Rupam did it in an alternate way. rather than reaching them via guitar riffs and bass slaps, Rupam used his craft of lyrical expertise. As if a larger portion of young Bengali generation who hardly read Shakti Chattopadhyay, hardly aware of Bengali literary strength was introduced to a language or a dogma which was very different from what they read in text books. A ‘Prosno’ could be matched with ‘I don’t know’ in Rupam’s poetry. A similar sounding answer to an obvious question triggered the liking of many. Rupam has this uncanny ability to spill out truth which we always wanted to say in life, but could never do. ‘Boli show cause ta ditey Joma’ , ‘Bondhuder bhireo ekla ekla ami khuje feeri lokkho amar’ and many more lines which we all knew within ourselves, but never said, was crooned by Rupam.
When I look back in the history of Bengali songs where female character names have been used, I see ‘Nilanjana’ , ‘Sudeshna’ ,’Jhinti’ and few more. But they all seem to be characters of dreams, unreal. Though being in the same genre of character songs and that too using the name of a living lady Hashnuahana has become a song synonymous to love, where ‘Mou’ supposed to take the back seat and the simile ‘Hashnuhana’ won the heart by long margins. These days, in live concerts Hashnuhana is no more a song of Rupam’s voice. The audience not only shares the duty, they snatch it from Rupams voice like dacoits of Chambal.

Rupam has changed over the years in more than one way. Not only voice, not only in literal way, but metaphorically too. Since 2007 the change has been drastic. I dont know whether the change was required, but one is thing is assured. Without those changes Rupam would not have been the Rupam, what he is now for larger audience. These days Rupam does music for movies, belts out solo album parallel to Fossils' acts. There’s a conscious approach to eat up the market during Pujas too. There are updates about every activity of Rupam and Rupam’s child on Twitter, Facebook, where the comments are exact opposite of what Rupam wants to say.

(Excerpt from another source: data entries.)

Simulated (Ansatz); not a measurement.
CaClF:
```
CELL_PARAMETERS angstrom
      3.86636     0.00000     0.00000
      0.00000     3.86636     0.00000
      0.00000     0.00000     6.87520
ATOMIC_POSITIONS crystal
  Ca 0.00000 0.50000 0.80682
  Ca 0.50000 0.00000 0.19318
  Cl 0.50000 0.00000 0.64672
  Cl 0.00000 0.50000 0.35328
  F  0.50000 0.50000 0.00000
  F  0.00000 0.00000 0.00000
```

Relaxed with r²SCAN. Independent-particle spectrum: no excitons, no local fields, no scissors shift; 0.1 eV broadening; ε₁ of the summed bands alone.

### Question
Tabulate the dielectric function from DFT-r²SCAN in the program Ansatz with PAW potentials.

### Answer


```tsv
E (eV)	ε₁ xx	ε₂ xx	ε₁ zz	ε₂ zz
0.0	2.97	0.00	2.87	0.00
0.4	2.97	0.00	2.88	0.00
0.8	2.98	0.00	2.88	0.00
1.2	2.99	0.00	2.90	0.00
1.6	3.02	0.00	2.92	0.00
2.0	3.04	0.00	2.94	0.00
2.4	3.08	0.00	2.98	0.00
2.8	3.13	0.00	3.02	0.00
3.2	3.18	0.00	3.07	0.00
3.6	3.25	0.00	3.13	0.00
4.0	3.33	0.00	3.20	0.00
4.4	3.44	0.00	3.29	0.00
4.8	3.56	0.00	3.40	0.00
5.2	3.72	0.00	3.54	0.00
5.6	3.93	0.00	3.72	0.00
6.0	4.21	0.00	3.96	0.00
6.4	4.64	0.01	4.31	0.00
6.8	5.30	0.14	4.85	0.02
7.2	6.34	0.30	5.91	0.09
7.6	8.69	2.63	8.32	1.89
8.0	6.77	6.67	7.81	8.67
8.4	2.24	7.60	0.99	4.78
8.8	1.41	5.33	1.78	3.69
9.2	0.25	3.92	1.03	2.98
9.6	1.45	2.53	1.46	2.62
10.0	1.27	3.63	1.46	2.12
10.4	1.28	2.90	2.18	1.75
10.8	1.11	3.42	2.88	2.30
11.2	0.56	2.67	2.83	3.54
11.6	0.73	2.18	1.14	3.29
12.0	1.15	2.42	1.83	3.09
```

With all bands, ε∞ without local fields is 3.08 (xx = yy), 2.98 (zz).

Though I hardly met Rupam, I still feel very close to him. I am sure many more like me feels the same. In spite of having a huge collection of many Rock and Metal acts from all over the globe I still listen to Fossils. I still remember those days when I used to get beaten by my parents, as no one would allow me to go to concerts and I escaped each and every time. It’s been a relation of 12 long years, where I have missed a joe sat show though having pass, written 5 English versions of Rupam’s song, received umpteen slaps from my family. I have seen Rupam grow his hair and as a performer, I have seen my English versioned Fossils songs on "about me's" of other ORKUT profiles(with a text 'written by Rupam Islam' beneath'). I have tried whole heartedly as a solo to understand the inner meaning of his songs. I have received abuses and slangs for doing so too. But still I could not get over Rupam’s hallucination.
On this 25th January, I again wish happy birthday to Rupam. Wish him all the success for future.